Gradient calculation with Chainrule

slimgroup / InvertibleNetworks.jl

A Julia framework for invertible neural networks

MIT License

152 stars 23 forks source link

Gradient calculation with Chainrule #48

Closed yl4070 closed 2 years ago

yl4070 commented 2 years ago

Hi, I watched on the presentation on JuliaCon, this package can be used with chainrule. However, I noticed the gradient is not calculated w.r.t parameters: the code in the slides is g = gradient(X->loss(X), X). Is this a typo or designed to work this way?

The presentation slides I was refer to: https://youtu.be/9M-zEGHY4i4?t=1023

mloubout commented 2 years ago

Yes the gradient is taken w.r.t to the input. All parameters in the nework will have their gradients computed for during the backpropagation. So basically g contains d loss(X)/ dX and each layer will have their parameter contain their gradients so that you can update them with the standard Flux/Zygote algorithms.
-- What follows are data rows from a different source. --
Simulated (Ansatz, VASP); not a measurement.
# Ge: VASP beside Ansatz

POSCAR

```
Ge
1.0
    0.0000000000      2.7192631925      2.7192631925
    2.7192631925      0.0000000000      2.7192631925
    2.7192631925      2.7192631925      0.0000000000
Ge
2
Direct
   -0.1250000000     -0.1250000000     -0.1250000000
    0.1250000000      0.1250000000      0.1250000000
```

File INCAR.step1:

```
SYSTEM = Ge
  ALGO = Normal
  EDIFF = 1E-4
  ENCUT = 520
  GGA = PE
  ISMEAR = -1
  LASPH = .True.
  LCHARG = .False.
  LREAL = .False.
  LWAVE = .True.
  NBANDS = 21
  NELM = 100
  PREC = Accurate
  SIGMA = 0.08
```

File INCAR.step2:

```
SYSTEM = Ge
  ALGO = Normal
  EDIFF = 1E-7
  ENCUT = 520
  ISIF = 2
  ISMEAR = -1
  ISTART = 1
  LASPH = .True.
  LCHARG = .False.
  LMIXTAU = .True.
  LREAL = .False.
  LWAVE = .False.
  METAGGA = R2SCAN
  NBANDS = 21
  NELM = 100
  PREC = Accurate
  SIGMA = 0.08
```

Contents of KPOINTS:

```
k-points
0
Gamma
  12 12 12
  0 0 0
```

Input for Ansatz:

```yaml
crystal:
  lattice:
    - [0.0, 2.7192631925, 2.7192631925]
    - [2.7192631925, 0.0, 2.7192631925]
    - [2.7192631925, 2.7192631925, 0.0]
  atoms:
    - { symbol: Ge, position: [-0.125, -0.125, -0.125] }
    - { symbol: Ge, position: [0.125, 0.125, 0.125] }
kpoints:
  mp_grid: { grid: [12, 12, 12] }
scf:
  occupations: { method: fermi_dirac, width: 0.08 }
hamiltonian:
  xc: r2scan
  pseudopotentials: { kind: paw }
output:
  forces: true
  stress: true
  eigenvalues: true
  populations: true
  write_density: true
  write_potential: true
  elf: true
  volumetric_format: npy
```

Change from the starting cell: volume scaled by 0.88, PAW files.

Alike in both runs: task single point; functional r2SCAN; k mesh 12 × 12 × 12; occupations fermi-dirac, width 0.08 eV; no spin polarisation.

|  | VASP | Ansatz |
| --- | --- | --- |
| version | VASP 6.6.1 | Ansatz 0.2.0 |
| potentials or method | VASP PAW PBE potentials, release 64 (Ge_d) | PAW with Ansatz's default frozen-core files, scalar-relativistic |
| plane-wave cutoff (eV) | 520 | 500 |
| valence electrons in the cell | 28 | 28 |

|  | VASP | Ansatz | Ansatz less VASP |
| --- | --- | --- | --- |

yl4070 commented 2 years ago

Thanks for replying. For the Flux layer, do I still need to do another round of gradient calculation w.r.t params? Is fluxblock an alternative to avoid another round of calculation for the example presented in the slides?

mloubout commented 2 years ago

The Flux cock layer is implemented in a similar way than out invertible layers and you shouldn't need and additional gradient calculation.